Strategy in governments
How to cope with turbulent times and avoid the tyrrany of an eternal present
I've written a piece on how to redesign government's strategy function, based on conversations with various governments around the world,many of which are grappling with how to better handle short, medium and long-term challenges.
I gave an opening talk to the OECD’s annual gathering of centres of government last week, linked to its ‘Government Unstuck’ initiative, on how to run centres - from communications to strategy, efficiency to cross-government techniques and institutional innovation.
This new paper is part of the answer. It sets out detailed options for any government that is serious about the medium to long-term, including how strategy teams can work much faster than in the past.
The shrinking of time horizons and the almost complete disappearance of strategy in many governments (including the UK) looks quite irresponsible in an era of much longer lives, turbulence and huge challenges such as AI. Luckily many realise this.

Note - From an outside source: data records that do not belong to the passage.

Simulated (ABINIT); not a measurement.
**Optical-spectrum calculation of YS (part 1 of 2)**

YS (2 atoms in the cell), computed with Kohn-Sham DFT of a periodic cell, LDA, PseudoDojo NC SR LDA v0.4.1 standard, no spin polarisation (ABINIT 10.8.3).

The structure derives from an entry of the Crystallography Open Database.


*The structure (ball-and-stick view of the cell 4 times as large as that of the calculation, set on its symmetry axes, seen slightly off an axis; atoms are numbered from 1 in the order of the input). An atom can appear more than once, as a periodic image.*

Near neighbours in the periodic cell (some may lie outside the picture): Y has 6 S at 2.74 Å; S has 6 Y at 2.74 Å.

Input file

You cannot regain trust if you are locked in an eternal present. And you cannot make good choices in the present if you don’t know where you’re headed.
Click here for the full paper: https://tial.org/wp-content/uploads/2026/03/Designing-strategy-for-governments-in-the-late-2020s.pdf


@geoffmulgan, this is a useful articulation of the strategic capacity challenge governments are facing.
What's interesting is how familiar many of these dynamics feel from governance reform work in fragile and conflict-affected contexts. In these environments, strategy rarely fails because of weak analysis or poor design alone. It often falters because the political incentives required to sustain long-term direction are missing.
Technical strategies struggle to endure when coalitions shift, institutional mandates weaken or short-term political pressures dominate.
As political fragmentation increases across Europe, this feels increasingly relevant. The challenge may not only be designing better strategic capabilities, but also understanding how strategy becomes politically durable as incentives become more contested.